This should explain how to check that - presumably by running pahole on
some sensible architecture.

> +* On ARM OABI user space, 16-bit member variables have 32-bit
> +  alignment, making them incompatible with modern EABI kernels.

I thought that OABI required structures as a whole to have alignment of
4, not individual members?  Which obviously does affect small
structures as members of other structures.

[...]
> +Information leaks
> +=================
> +
> +Uninitialized data must not be copied back to user space, as this can
> +cause an information leak, which can be used to defeat kernel address
> +space layout randomization (KASLR), helping in an attack.
> +
> +As explained for the compat mode, it is best to not avoid any implicit

Delete "not".

> +padding in data structures, but if there is already padding in existing
> +structures, the kernel driver must be careful to zero out the padding
> +using memset() or similar before copying it to user space.

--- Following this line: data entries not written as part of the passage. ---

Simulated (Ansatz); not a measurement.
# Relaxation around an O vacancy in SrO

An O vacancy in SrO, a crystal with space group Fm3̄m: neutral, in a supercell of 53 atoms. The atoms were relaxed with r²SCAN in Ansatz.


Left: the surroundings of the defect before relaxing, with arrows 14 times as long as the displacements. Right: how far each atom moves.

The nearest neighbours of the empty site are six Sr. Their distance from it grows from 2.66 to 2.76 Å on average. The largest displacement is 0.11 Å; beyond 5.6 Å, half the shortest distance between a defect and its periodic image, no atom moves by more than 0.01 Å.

This sentence is rather too long.  Also it can be read as suggesting
that one should somehow identify and memset() the padding just before
copying to user-space.  I suggest an alternate wording:

For this reason (and for compat support) it is best to avoid any
implicit padding in data structures.  Where there is implicit padding
in an existing structure, kernel drivers must be careful to fully
initialize an instance of the structure before copying it to user
space.  This is usually done by calling memset() before assigning to
individual members.

[...]
> +Alternatives to ioctl
> +=====================
[...]
> +* A custom file system can provide extra flexibility with a simple
> +  user interface but add a lot of complexity to the implementation.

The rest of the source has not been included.